Now, pass the address of the connected wallet, as well as the global identifier for the Counter. This is in similar format to the global identifier type for function calls:
${PACKAGE_ID}::counter_nft::Counter
That’s it, now put the hook into the UI component PlayerListCounterNft.tsx and display the data:
export function PlayerListCounterNft() {
const { data, isLoading, error, refetch } = useFetchCounterNft();
const { mutate: execCreateCounterNFT } = useSignAndExecuteTransaction();
return (
<Container mb={'4'}>
<Heading size="3" mb="2">
Counter NFTs
</Heading>
{error && <Text>Error: {error.message}</Text>}
<Box mb="3">
{data.length > 0 ? (
data.map((it) => {
return (
<Box key={it.data?.objectId}>
<Text as="div" weight="bold">
Object ID:
</Text>
<Text as="div">{it.data?.objectId}</Text>
<Text as="div" weight="bold">
Object Type:
</Text>
<Text as="div">{it.data?.type}</Text>
</Box>
);
})
) : (
<Text>No CounterNFT Owned</Text>
)}
</Box>
</Container>
);
}
For the case when there is no existing Counter object, mint a new Counter for the connected wallet. Also add the minting logic into PlayerListCounterNft.tsx when the user clicks the button. You already know how to build and execute a Move call with TransactionBlock and initialize_house_data(), you can implement a similar call here.

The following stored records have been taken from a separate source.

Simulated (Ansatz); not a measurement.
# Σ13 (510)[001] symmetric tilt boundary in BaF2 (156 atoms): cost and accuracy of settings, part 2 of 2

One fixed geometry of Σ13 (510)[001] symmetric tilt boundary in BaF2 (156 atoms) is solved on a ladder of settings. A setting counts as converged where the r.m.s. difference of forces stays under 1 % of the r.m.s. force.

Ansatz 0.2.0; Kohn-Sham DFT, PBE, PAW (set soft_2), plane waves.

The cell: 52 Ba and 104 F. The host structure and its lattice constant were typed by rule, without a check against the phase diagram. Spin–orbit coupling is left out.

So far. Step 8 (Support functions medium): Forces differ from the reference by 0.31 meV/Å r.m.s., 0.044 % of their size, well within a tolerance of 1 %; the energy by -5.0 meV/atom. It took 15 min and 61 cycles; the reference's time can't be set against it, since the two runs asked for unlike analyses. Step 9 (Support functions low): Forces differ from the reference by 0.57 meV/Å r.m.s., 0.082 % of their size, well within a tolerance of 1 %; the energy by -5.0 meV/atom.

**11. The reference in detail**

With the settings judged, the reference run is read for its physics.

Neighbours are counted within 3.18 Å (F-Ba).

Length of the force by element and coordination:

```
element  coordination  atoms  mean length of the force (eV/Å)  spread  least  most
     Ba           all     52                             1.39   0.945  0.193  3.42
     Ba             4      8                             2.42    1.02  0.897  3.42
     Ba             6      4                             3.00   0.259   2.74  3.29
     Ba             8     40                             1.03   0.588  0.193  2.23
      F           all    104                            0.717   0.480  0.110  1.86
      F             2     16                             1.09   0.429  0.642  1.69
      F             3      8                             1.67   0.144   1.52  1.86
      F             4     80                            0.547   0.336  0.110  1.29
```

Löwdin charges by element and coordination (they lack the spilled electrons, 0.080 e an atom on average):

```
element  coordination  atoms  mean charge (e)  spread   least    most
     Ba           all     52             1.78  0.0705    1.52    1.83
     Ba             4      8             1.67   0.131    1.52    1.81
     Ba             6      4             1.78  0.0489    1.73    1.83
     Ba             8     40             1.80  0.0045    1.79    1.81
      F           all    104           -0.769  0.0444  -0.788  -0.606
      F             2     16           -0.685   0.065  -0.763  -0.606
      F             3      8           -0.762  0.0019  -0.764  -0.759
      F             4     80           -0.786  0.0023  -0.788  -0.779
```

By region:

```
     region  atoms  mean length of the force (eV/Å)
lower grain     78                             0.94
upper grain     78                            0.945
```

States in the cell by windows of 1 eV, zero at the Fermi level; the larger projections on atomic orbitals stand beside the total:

As you might recall with Transaction, outputs from the transaction can be inputs for the next transaction. Call counter_nft::mint(), which returns the newly created Counter object, and use it as input for counter_nft::transfer_to_sender() to transfer the Counter object to the caller wallet:
const txb = new Transaction();
const [counterNft] = txb.moveCall({
target: `${PACKAGE_ID}::counter_nft::mint`,
});
txb.moveCall({
target: `${PACKAGE_ID}::counter_nft::transfer_to_sender`,
arguments: [counterNft],
});
execCreateCounterNFT(
{
transaction: txb,
},
{
onError: (err) => {
toast.error(err.message);
},
onSuccess: (result) => {
toast.success(`Digest: ${result.digest}`);
refetch?.();
},
},
);
Great, now you can create the game with the created Counter object. Isolate the game creation logic into PlayerCreateGame.tsx. There is one more thing to keep in mind - to flag an input as an on-chain object, you should use txb.object() with the corresponding object ID.
// Create new transaction
const txb = new Transaction();
// Player stake
const [stakeCoin] = txb.splitCoins(txb.gas, [MIST_PER_SUI * BigInt(stake)]);
// Create the game with CounterNFT
txb.moveCall({
target: `${PACKAGE_ID}::single_player_satoshi::start_game`,
arguments: [
txb.pure.string(guess),
txb.object(counterNFTData[0].data?.objectId!),
stakeCoin,
txb.object(houseDataId),
],
});
execCreateGame(
{
transaction: txb,
},
{
onError: (err) => {
toast.error(err.message);
},
onSuccess: (result: SuiTransactionBlockResponse) => {
toast.success(`Digest: ${result.digest}`);
},
},
);
One final step remains: settle the game. There are a couple of ways you can use the UI to settle the game:
- Create a Settle Game button and pass all the necessary arguments to the
single_player_satoshi::finish_game()Move call. - Settle the game automatically through an events subscription. This example uses this path to teache good practices on events and how to subscribe to them.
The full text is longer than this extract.